The early Christians unanimously testify to the Perpetual Virginity of Mary, the Immaculate Conception, and the Assumption. They also prayed to her.


The oldest surviving image of Mary dating back to the 2nd century



Is there evidence the early Christians prayed to Mary?


“Beneath your compassion we take refuge, Theotokos [Mother of God]. Our petitions do not despise in time of trouble, but from dangers ransom us, Only Holy, Only Blessed” (Letter found in Egypt, Circa 250 AD)


“Under thy compassion we take refuge, O Mother of God. Do not despise our petitions in the time of trouble, but from dangers ransom us, singularly holy, singularly blessed.” (Rylands Papyrus P470, Egypt, circa 250 AD)

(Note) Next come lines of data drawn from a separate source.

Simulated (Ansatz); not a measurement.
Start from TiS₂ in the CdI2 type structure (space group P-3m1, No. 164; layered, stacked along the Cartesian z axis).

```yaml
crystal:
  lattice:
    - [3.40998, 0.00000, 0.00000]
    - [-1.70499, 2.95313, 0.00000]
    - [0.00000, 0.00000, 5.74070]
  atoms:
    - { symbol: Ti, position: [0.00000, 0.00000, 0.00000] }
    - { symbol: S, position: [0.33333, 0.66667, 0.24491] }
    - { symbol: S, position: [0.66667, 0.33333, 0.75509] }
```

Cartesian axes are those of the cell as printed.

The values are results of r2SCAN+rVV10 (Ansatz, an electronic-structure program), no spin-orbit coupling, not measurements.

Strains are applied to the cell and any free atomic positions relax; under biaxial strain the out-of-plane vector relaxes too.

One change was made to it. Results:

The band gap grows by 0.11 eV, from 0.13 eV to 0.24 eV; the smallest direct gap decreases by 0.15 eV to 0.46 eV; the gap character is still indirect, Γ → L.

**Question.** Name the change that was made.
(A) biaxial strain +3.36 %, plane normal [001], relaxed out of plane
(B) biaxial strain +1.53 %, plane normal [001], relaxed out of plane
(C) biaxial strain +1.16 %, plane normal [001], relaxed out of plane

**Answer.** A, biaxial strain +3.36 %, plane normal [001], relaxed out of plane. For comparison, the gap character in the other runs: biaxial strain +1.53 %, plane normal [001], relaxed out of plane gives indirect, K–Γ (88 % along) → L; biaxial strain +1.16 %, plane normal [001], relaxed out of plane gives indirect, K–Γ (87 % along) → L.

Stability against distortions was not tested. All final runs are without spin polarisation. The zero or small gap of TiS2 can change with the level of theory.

“Hail to you for ever, Virgin Mother of God, our unceasing joy, for to you do I turn again. You are the beginning of our feast; you are its middle and end; the pearl of great price that belongs to the kingdom; the fat of every victim, the living altar of the bread of life [Jesus]. Hail, you treasure of the love of God. Hail, you fount of the Son’s love for man. . . . You gleamed, sweet gift-bestowing Mother, with the light of the sun; you gleamed with the insupportable fires of a most fervent charity, bringing forth in the end that which was conceived of you . . . making manifest the mystery hidden and unspeakable, the invisible Son of the Father — the Prince of Peace, who in a marvelous manner showed himself as less than all littleness.


“Therefore, we pray [ask] you, the most excellent among women, who glories in the confidence of your maternal honors, that you would unceasingly keep us in remembrance. O holy Mother of God, remember us, I say, who make our boast in you, and who in august hymns celebrate the memory, which will ever live, and never fade away.


And you also, O honored and venerable Simeon, you earliest host of our holy religion, and teacher of the resurrection of the faithful, do be our patron and advocate with that Savior God, whom you were deemed worthy to receive into your arms. We, together with you, sing our praises to Christ, who has the power of life and death, saying, “You are the true Light, proceeding from the true light; the true God, begotten of the true God” (ibid.). (Methodius of Olympus, Oration on Simeon and Anna 14, 305 AD)


“Under the holy place of M[ary?] I wrote there the [names] The image I adored Of her…” (An inscription written sometime between 60–200s AD in a early church, The Grotto of the Annunciation in Jerusalem)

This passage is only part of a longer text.